The HTTP Query Method

This paragraph is the key:

> The QUERY method provides a solution that spans the gap between the use of GET and POST. As with POST, the input to the query operation is passed along within the content of the request rather than as part of the request URI. Unlike POST, however, the method is explicitly safe and idempotent, allowing functions like caching and automatic retries to operate.

nonethewiser · a year ago

But doesn't this beg the question: why not GET with query params?

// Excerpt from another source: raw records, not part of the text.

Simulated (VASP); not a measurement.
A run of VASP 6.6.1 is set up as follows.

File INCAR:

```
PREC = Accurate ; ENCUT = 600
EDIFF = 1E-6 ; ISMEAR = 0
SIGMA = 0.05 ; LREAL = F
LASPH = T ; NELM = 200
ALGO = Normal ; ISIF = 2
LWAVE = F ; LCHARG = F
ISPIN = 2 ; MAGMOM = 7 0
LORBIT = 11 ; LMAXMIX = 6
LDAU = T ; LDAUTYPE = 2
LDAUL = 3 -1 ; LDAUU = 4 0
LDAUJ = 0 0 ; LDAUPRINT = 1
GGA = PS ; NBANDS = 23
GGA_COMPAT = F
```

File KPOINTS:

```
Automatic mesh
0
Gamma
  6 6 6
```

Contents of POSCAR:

I'm not necessarily against it - I've had the urge to send a body on a GET request before (cant recall or justify the use-case, however).

Reasons I can think of:

- browsers limit url (and therefore) query param size

- general dev ergonomics

The practical limits (ie, not standard specified limits) on query param size seems fair but its worth mentioning there are practical limits to body size as well introduced by web servers, proxies, cloud api gateways, etc or ultimately hardware. From what I can see this is something like 2kb for query params in the lower end case (Chrome's 2083 char limit) and 10-100mb (but highly variable and potentially only hardware bound) for body size.

In both cases it's worth stating that the spec is being informed by practical realities outside of the spec. In terms of the spec itself, there is no limit to either body size or query param length. How much should the spec be determined by particular implementation details of browsers, cloud services, etc.?

treve · a year ago

With a request body you can also rely on all the other standard semantics that request bodies afford, such as different content-types, content encoding. Query parameters are also often considered less secure for things like PII and (less important these days) query parameters don't really define character encoding.

But generally the most important reason is that you can take advantage of the full range of mimetypes, and yes practicality speaking there's a limit on how much you should stuff in a query parameter.

This has resulted in tons of protocols using POST, such as GraphQL. This is a nice middle ground.

chrsig · a year ago

Servers have to limit header size as well, since content-length isn't available. Without a bounded header size the client can just send indefinitely.

Also just impossible to read, and url encoding is full of parser alignment issues. I have to imagine that QUERY would support a json request body.

nine_k · a year ago

Size can be a very practical concern if your query parameter is e.g. a picture.

Not showing the URL in various logs can be a concern if your query parameters are sensitive.

cryptonector · a year ago

Reasons:

  - URI length limits (not just
    browsers, but also things
    like Jersey)
  
  - q-params are ugly and limiting
    by comparison to an arbitrarily
    large and complex request body
    with a MIME type

However, q-params are super convenient because the query is then part of the URI, which you can then cut-n-paste around. Of course, a convenient middle of the road is to use a QUERY which returns not just query results but also a URI with the query expressed as q-params so you can cut-n-paste it.

MBCook · a year ago

This avoid changing the definition of GET. Who knows how many middle boxes would mess with things if you did that because they “know” what GET means and so their thing is “safe”.

Until GET changes.

People aren’t using QUERY yet so that problem doesn’t exist.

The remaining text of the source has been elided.